American Indians protest treatment at school

School and law enforcement officials denied Wednesday their actions after a fight at Carson High School were motivated by race, as claimed by a group of American Indians during Tuesday's school board meeting.

"We're very concerned and very upset about things that have occurred at the high school," Linda Grayshield, of the Carson Indian Colony, told board members. "A number of Indian students were brought into the office and questioned and told to fill out yellow cards that list them as gang members. The label is very distressing."

Sheriff Kenny Furlong said no such cards exist. He said the students filled out field interrogation sheets, which do not identify them as gang members.

"The information that was retrieved was routine in matter," he said.

About 30 American Indians attended the school board meeting in protest.

"We want a safe, positive learning environment and we're not finding that," Grayshield said.

School Board President John McKenna assured them their complaints would be heard.

"We value our students from your community," he said. "We want them to have the best education in the schools. They're your schools, too."

The incident began Thursday when a fight broke out between two high school students.

Both students were taken to the dean's office and one was arrested. Furlong said other members of the crowd supporting the fight were identified and also brought into the dean's office, where they were told to fill out the cards.

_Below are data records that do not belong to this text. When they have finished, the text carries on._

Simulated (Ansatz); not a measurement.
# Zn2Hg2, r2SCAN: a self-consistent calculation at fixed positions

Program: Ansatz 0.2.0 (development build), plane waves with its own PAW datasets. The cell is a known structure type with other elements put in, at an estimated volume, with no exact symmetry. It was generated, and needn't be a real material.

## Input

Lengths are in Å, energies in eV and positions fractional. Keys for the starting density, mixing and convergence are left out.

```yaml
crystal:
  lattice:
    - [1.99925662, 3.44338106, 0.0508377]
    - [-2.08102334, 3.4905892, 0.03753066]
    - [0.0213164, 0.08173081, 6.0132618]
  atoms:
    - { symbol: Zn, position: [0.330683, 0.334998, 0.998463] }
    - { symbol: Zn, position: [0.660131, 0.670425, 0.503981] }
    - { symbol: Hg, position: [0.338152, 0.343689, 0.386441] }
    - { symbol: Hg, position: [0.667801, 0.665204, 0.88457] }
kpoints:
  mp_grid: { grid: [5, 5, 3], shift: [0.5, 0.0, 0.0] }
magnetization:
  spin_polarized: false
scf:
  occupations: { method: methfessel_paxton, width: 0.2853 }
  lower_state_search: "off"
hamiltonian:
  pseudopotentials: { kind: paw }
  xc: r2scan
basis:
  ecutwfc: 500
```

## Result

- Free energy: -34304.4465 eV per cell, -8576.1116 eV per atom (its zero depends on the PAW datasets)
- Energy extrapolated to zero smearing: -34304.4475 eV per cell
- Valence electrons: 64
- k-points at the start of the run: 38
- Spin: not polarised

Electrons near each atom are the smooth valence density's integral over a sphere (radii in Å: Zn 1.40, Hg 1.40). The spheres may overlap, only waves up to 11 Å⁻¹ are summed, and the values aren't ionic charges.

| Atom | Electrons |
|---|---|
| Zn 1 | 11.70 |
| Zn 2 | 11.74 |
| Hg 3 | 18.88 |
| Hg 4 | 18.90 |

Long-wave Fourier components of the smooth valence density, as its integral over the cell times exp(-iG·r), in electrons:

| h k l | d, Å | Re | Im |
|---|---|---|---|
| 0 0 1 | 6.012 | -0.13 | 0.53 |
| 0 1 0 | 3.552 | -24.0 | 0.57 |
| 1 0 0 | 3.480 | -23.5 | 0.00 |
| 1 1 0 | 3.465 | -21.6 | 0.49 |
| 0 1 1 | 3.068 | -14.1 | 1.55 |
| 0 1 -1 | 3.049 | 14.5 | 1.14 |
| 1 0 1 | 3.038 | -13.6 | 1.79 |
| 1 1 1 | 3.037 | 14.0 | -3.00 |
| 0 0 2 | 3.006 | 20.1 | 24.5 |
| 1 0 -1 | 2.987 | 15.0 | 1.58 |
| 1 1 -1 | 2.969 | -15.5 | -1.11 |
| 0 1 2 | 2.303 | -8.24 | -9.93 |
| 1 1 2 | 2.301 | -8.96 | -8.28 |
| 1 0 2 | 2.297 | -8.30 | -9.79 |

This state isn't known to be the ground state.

Grayshield requested a meeting with school and law enforcement officials to discuss the incident.

Superintendent Mary Pierczynski said Wednesday she had spoken with Grayshield and tentative meeting plans were established.

"We're always willing to talk with parents," she said. "And this meeting will certainly go beyond just talking about the incident. They are interested in talking about student achievement and curriculum matters as well."

Furlong said his staff will also participate in the conference.